Equations (27) and (28) include a change to the right-hand-side matrix **B** of the system of linear equations to enable the forward solve result **Z** to be modified in addition to the Cholesky factor.

Fig. 3 illustrates an update modification performed on the system of equations previously factorized in Fig. 2(b). For each of the modification operations, if an element in row *j* of the factorized matrix is modified (added, removed, updated, or downdated), the elements of the factor that are changed are limited to the columns *j* to *n.* Considering the Cholesky factorization process in Fig. 2, this is a logical result, since these columns of the Cholesky factor were previously produced after the modified variable was marginalized from the active submatrix.

### D. Maintaining a Factor of the VAN Information Matrix

The information-form VAN filter operations of Section III-B can all be described using the row addition, row deletion, update, and downdate modifications.

The prediction with augmentation equations (8) and (9) can be implemented with row additions for the new pose variables, and an update on the previous pose states. Similarly, the prediction without augmentation equations (10) and (11) can be implemented with row removal and row addition operations to perform the changes to the current vehicle pose states, and a downdate on the previous pose states. The observation update equations (17) and (18) can simply be implemented with a single update modification.

Modifications are used to maintain an up-to-date factor after prediction and vehicle state observation operations. However, when a loop-closure observation is applied between past poses, the structure of the information matrix is significantly changed, causing the previous variable ordering to be ineffective in minimizing fill-in. Therefore, when a loop-closure observation is applied to the filter, a new variable ordering is found, and a new factor of the information matrix is calculated.
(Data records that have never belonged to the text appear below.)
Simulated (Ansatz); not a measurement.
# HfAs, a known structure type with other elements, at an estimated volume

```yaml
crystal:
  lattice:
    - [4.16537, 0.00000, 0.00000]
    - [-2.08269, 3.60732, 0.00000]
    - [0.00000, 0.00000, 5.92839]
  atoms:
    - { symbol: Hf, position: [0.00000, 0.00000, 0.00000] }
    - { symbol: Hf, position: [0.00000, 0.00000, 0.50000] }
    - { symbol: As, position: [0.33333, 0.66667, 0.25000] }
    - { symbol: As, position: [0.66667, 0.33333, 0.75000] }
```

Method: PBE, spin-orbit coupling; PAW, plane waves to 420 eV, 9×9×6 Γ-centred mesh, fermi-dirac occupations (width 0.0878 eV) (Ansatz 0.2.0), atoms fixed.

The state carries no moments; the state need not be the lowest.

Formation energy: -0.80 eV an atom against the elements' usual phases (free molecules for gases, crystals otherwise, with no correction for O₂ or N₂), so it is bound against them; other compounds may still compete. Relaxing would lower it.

### E. Variable Ordering for Efficient VAN Operations

Prediction operations and observations of the current vehicle states are the most frequent procedures in a SLAM algorithm, with the number of loop-closure observations being relatively small. After considering the pattern of modified factor elements in Fig. 3, it is clear that ordering the vehicle states last will minimize the complexity of maintaining a factor of the VAN information matrix.

If the current vehicle states are ordered last, the number of elements in the factor that need to be recalculated is independent of the number of augmented poses, allowing the Cholesky factorization modifications for the prediction and vehicle state observation operations to be performed in constant time.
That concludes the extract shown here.